In addition, to accurately measure the overheads of Azure Function Apps, we offer burst
and sequential
invocation type that doesn't distinguish
between cold and warm startups. These experiment types help to measure the invocation latencies for platforms where a single sandbox can handle multiple invocation requests. The main difference between both experiments is that the sequential
experiment invokes functions sequentially, helping to investigate potential scalability issues.
These experiments produce four types of timing results. All measurements are always in microseconds.
exec_time
- the actual time needed to execute the benchmark function, as measured by our lightweight shim.client_time
- the time measured by the SeBS driver on the client machine. This time includesprovider_time
, the overheads of the cloud gateway and FaaS management platform, as well as the data transmission time.connection_time
- the time needed to establish an HTTP connection with the cloud gateway and start data transmission, as reported by cURL (PRETRANSFER_TIME
).provider_time
- the execution time reported by the cloud provider. This time includesexec_time
, the additional initialization time, and the small overheads of the SeBS shim wrapper.
In addition, on AWS, we provide billing_time
in milliseconds, rounded up to the nearest integer.
The cloud provider uses this value to determine the cost of running the function.

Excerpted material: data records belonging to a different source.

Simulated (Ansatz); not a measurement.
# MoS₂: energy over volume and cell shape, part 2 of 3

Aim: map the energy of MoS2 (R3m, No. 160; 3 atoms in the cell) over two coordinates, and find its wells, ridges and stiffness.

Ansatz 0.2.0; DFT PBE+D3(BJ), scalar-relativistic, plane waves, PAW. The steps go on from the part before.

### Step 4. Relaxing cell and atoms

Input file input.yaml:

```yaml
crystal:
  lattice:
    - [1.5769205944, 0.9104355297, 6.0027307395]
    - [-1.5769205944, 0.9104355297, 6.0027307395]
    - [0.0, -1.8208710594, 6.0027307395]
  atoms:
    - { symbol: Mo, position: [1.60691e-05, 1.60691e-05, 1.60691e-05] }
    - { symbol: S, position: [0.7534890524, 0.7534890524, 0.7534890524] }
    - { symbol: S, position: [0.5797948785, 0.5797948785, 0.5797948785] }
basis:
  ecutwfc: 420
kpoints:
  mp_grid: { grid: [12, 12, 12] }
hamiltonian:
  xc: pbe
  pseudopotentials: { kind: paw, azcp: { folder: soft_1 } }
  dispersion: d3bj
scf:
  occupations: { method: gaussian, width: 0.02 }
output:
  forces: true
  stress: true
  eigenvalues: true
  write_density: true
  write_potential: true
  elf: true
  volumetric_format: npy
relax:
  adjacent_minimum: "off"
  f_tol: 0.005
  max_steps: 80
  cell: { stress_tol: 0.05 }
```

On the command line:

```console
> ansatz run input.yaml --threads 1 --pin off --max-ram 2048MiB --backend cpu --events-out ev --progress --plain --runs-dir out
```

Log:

The file config/example_perf_cost.json
contains an example of configuration:
"experiments": {
"type": "perf-cost",
"perf-cost": {
"benchmark": "110.dynamic-html",
"experiments": ["cold", "warm", "burst", "sequential"],
"input-size": "test",
"repetitions": 50,
"concurrent-invocations": 10,
"memory-sizes": [128, 256]
}
}
The field benchmark
and input-size
specifies the benchmark function to be executed. SeBS will invoke the experiment with all configurations specified in experiments
(see details above). The function will be invoked in batches, each consisting of concurrent-invocations
instances until SeBS gathers as many results as specified in repetitions
. While the number of submitted batches usually equals repetitions/concurrent-invocations
, this can change between experiments as some results might be dropped. For example, a cold
experiment will ignore all results from a warm container. Furthermore, SeBS will repeat all experiments for each memory configuration provided in memory-sizes
.
To execute the benchmark, provide the path to the configuration:
sebs.py experiment invoke perf-cost --config config/example_perf_cost.json --output-dir experiments-result
At the end of each configuration, you should in the output statistical results summarizing the experiment:
[01:37:06.771021] Experiment.PerfCost-04bb Mean 1833.9122199999995 [ms], median 1807.8809999999999 [ms], std 199.52839969009824, CV 10.879931848106574
[01:37:06.771779] Experiment.PerfCost-04bb Parametric CI (Student's t-distribution) 0.95 from 1776.631172772216 to 1891.193267227783, within 3.1234345135550483% of mean
[01:37:06.778019] Experiment.PerfCost-04bb Non-parametric CI 0.95 from 1794.195 to 1819.858, within 0.7097535733823193% of median
[01:37:06.778648] Experiment.PerfCost-04bb Parametric CI (Student's t-distribution) 0.99 from 1757.522715922139 to 1910.30172407786, within 4.165384975615708% of mean
[01:37:06.778731] Experiment.PerfCost-04bb Non-parametric CI 0.99 from 1790.051 to 1821.556, within 0.8713239422285015% of median
The full data can be found in the experiments-result/perf-cost
directory. Each file has a format of <experiment>_results_<mem-size>.json
, and contains the data for each invocation in a human-readable JSON format. Furthermore, SeBS will produce an additional file, result.csv
, containing all data in a single tabular file.
We support querying cloud logs to locate cloud provider billing data. SeBS achieves this by reading the experiment data obtained in the previous step, finding all invocation IDs, querying cloud log entries, and finding matching data. To process results, run:
sebs.py experiment process perf-cost --config config/example_perf_cost.json --output-dir experiments-result
For example, on the AWS, you should see the following output for each experiment configuration:
[02:16:22.871599] AWS.Config-81b0 Using cached config for AWS
[02:16:23.118470] AWS-696e Waiting for AWS query to complete ...
[02:16:24.449393] AWS-696e Waiting for AWS query to complete ...
[02:16:25.795266] AWS-696e Received 60 entries, found results for 50 out of 50 invocations
Afterward, you will find a new file for each experiment configuration called <experiment>_results_<mem-size>-processed.json
. Each invocation will have a new data entry, containing billing data and time as measured by the cloud provider:
"billing": {
"_billed_time": 968,
"_gb_seconds": 123904,
"_memory": 128
}
Warning Depending on the cloud provider, not all invocations might have corresponding results in cloud logs. Thus, increasing the number of repetitions by roughly 10% is recommended to ensure the desired number of repetitions.
Measures the distribution of network latency between benchmark driver and function instance.
Requirement: public IP.
The experiment performs the clock drift synchronization protocol to accurately measure the startup time of a function by comparing benchmark driver and function timestamps.
Requirement: public IP.
(WiP) Executes test functions multiple times, with varying size, memory and runtime configurations, to test for how long function instances stay alive. The result helps to estimate the analytical models describing cold startups. Currently supported only on AWS.